Moreover, as our customer database grew and continues to grow, weekly trading emails have become the biggest driver of sales.
How is the company growing?
We have set ourselves an ambitious growth strategy for the first five years. For example, we set out to double year on year and for two and a half years we have met that challenge, achieving £279k turnover in 2016, and £527k turnover in 2017, more than a 89 per cent growth on the previous year. Whilst we are yet to reach break-even position we are in line with our forecasts, and I have faith that we will see this happen soon.
How important is an inspirational figurehead to a scale-up company?

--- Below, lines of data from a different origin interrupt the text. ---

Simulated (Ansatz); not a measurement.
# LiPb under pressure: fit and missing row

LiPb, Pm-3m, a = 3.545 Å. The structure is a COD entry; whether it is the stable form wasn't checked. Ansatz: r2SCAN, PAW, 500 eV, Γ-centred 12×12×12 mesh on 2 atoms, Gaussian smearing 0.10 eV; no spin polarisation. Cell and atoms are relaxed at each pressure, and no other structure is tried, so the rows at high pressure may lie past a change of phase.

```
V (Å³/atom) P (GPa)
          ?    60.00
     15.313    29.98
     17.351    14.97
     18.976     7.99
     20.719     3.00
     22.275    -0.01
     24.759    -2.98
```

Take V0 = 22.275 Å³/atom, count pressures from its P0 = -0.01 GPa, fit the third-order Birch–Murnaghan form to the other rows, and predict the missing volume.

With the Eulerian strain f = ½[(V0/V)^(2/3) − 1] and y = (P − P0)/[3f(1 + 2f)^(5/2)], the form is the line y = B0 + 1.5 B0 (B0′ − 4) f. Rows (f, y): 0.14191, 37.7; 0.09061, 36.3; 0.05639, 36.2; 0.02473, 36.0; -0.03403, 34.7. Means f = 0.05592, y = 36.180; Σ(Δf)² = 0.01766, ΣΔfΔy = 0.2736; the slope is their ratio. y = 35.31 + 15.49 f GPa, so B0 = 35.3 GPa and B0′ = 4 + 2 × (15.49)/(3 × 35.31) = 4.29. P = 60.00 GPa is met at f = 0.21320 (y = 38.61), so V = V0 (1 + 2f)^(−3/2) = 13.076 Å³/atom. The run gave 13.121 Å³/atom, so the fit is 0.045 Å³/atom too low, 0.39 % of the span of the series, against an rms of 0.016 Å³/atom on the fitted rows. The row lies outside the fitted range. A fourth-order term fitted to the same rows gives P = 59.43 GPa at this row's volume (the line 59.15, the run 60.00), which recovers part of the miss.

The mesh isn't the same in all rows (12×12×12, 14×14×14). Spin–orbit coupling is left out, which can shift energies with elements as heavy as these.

I think it’s vital that an inspirational figurehead heads up a company – if you’re unable to inspire your staff, how will you get them motivated to succeed? I would define my own leadership style as collaborative with an emphasis on teamwork and transparency. I also believe in creating a working environment where people enjoy each other’s company. Lunchtime is a great time to do this – every day myself and the team all sit down in my kitchen and enjoy lunch together, and we all use it as an opportunity to ‘down tools’ and spend some quality time as a team. Taking a break during the working day is vital to helping employees be more productive.
As a result of we have been able to build a team of supportive, motivated and experienced people who can offer a helping hand or advice when the going gets tough! I think partners, advisers and investors will always be appreciative of someone who is transparent, as it means you can manage expectations and build trust.